This example represents a straight beam with stress recovery, only at end A.
(1) (2) (3) (4) (5) (6) (7) (8) (9) (10)
PBEAM 9 7 9.5 18.073 98.792   0.813
0.0 2.0 0.0 -2.0
NO 1.0
2.1
0.5

## Example 2

This example represents a tapered beam with an intermediate section defined halfway along its length and stress recovery at both end A and end B.
Note: The blank line after YES is entered for Stress Output (SO) at end B.
(1) (2) (3) (4) (5) (6) (7) (8) (9) (10)
PBEAM 9 7 9.5 18.073 98.792   0.813
0.0 2.0 0.0 -2.0
NO 0.5 6.5 5.385 35.542   0.563
YES 1.0 3.5 0.698 7.292   0.313

2.1
0.5

## Definitions

Field Contents SI Unit Example
PID Unique simple beam property identification.
Integer
Specifies an identification number for this property.
<String>
Specifies a user-defined string label for this property. 2

No default (Integer > 0 or <String>)

MID Material identification. 1 2
Integer
Specifies a material identification number.
<String>
Specifies a user-defined material identification string.

No default (Integer > 0 or <String>)

A(A) Area of beam cross-section at end A.

No default (Real > 0.0)

I1(A) Area moment inertia in plane 1 about the neutral axis at end A.

No default (Real > 0.0)

I2(A) Area moment inertia in plane 2 about the neutral axis at end A.

No default (Real > 0.0)

I12(A) Area product inertia at end A (I1 * I2 > I122).

Default = 0.0 (Real)

J(A) Torsional stiffness parameter at end A.

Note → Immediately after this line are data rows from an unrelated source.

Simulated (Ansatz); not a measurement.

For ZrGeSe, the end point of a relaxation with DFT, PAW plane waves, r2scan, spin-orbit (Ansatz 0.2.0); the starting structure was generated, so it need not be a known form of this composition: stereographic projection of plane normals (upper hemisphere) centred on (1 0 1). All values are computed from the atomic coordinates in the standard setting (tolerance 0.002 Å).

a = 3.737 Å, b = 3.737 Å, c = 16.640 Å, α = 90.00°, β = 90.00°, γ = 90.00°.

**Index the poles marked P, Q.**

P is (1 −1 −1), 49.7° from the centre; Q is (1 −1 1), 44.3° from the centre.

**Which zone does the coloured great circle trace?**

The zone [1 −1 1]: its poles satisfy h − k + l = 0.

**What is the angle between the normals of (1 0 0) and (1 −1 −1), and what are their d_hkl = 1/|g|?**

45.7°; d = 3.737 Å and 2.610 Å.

Default = 0.0 (Real ≥ 0.0)

NSM(A) Nonstructural mass per unit length at end A.

Default = 0.0 (Real)

Ci(A), Di(A), Ei(A), Fi(A) The y and z locations in element coordinates for stress data recovery at end A. (i=1 is y and i=2 is z).

Default = 0.0 for all entries (Real)

SO Stress output request option for intermediate stations and end B. 6 7 8 9
NO
The following continuation line (containing fields C1 through F2) must be omitted for that intermediate station, and no stresses are recovered for that intermediate station.
YESA
The following continuation line (containing fields C1 through F2) must be omitted for that intermediate station, and stresses, for that intermediate station, are recovered at the stress recovery locations identified for end A.
YES (Default)
The following continuation line (containing fields C1 through F2) must contain the same stress recovery locations as the first continuation line (containing fields C1(A) through F2(A)) or must be entirely blank.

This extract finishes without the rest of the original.